A significant surge in China's international payment system has recently drawn market attention.
On April 9, 2026, the daily transaction value on China's Cross-Border Interbank Payment System (CIPS) reached a record 1.22 trillion yuan. This wasn't a one-off event; the daily average for March had already jumped by over 48% compared to February. The primary catalyst for this sudden increase appears to be the geopolitical instability stemming from the war in the Middle East, which began in late February.
Let's trace the causal chain. First, the outbreak of war involving Iran immediately raised concerns about the risks associated with the dominant US dollar and SWIFT payment network. Any country involved in a conflict could face sanctions, effectively cutting them off from global trade. This reminded many nations of the need for alternative payment channels.
Second, the conflict led to severe disruptions in the Strait of Hormuz, a critical chokepoint for global oil supplies. This physical risk, combined with soaring oil prices and insurance costs, created a powerful incentive for countries, especially those trading energy with China, to find more stable and predictable payment methods. The yuan, supported by China's own payment infrastructure, emerged as a viable alternative.
This is where China's long-term preparations came into play. For years, China has been steadily building up its financial infrastructure, including CIPS, extensive currency swap lines with various central banks, and the experimental mBridge project for wholesale digital currency payments. When the geopolitical shock created a sudden demand for a non-dollar payment route, this pre-existing infrastructure was ready to absorb the traffic.
However, it's crucial to maintain perspective. While the growth is notable, the 'wall' of dollar dominance is still immense. CIPS's record-breaking day of about $178 billion is still less than 9% of the daily average of CHIPS, the main US system for large-value dollar payments. The yuan's share in global payments via SWIFT also remains in the low single digits. The dollar's deep, liquid asset markets and the network effects of its incumbency are advantages that won't disappear overnight.
- CIPS (Cross-Border Interbank Payment System): A Chinese payment system that offers clearing and settlement services for its participants in cross-border yuan payments and trade.

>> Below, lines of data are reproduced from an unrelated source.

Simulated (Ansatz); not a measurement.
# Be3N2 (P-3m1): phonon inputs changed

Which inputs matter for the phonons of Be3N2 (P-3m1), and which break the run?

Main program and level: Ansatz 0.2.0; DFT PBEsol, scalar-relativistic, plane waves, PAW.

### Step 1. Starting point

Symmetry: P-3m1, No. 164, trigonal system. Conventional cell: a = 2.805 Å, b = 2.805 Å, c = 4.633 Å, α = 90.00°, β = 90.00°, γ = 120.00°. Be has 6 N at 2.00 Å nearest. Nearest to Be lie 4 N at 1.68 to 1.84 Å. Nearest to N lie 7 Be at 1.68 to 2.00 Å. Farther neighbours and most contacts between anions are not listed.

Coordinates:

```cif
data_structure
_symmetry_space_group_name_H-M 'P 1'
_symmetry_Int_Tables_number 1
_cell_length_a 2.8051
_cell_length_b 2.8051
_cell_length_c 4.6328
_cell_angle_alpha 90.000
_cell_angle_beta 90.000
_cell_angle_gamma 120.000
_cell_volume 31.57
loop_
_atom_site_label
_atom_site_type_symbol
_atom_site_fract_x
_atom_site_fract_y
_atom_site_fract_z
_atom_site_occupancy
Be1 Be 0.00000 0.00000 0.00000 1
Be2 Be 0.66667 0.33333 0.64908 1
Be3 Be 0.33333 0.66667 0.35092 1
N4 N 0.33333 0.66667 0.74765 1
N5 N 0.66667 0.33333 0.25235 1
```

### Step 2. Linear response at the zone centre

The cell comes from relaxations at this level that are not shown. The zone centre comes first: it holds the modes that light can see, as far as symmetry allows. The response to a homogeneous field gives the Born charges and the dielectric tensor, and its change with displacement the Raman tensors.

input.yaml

- SWIFT (Society for Worldwide Interbank Financial Telecommunication): A global messaging network that financial institutions use to securely transmit information and instructions, such as money transfer orders.
- Currency Swap: An agreement between two central banks to exchange their respective currencies. It allows a central bank to obtain foreign currency from the partner central bank to provide liquidity to its domestic commercial banks.